This first comprehensive history in a Western language of the development of Japanese astronomy has interest beyond its immediate subject area, for astronomy has often been the focus of the transmission of a wide range of scientific ideas from one culture to another, and, concomitantly, the focus of conflict between opposing modes of thought.

In its earlier phases, Japanese astronomy was completely dominated by Chinese concepts. The author begins his study with a description of the three major aspects of Chinese astronomy--astrology, calendar-making, cosmology--and its influence in Japan from the sixth to the early sixteenth centuries. Up to now little has been known outside the East of the slow evolution of Chinese astronomy during this era.
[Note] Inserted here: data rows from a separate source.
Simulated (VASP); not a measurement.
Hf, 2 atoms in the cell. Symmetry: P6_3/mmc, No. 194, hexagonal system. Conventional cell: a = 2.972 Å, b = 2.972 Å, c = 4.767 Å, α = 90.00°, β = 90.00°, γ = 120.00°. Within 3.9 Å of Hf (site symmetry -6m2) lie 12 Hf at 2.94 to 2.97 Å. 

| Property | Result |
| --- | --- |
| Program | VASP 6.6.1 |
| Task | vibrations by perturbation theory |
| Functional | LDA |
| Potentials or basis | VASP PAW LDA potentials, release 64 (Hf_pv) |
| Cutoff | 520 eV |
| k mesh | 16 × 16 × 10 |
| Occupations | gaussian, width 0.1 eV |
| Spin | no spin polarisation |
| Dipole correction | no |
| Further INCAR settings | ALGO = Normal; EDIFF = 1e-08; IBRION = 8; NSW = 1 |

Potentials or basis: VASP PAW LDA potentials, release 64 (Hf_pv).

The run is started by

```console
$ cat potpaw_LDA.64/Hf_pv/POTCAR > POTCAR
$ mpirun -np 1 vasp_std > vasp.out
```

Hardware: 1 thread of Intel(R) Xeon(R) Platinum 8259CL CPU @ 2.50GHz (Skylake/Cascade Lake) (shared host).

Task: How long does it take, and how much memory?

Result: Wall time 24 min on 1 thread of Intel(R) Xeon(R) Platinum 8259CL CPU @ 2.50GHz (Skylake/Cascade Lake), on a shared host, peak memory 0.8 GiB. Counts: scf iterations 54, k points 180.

Mr. Nakayama goes on in Part II to examine the period between the late sixteenth and early eighteenth centuries in which Western ideas challenged the Chinese tradition in Japan. In Part III, which covers the years between the mid-eighteenth and the late nineteenth centuries, the author traces the growing recognition in Japan of the supremacy of Western astronomy.

Mr. Nakayama explains the historical background, with particular emphasis on the accessibility of foreign ideas at different times. Pointing out that, although technical astronomical data are essentially the same regardless of origin, their interpretation is largely determined by cultural factors, the author thoroughly examines the superimposition of Western cosmology on the radically different Chinese modes of thought prevalent in Japan. His study provides evidence on which aspects of Western astronomy were truly universal and which solely Western.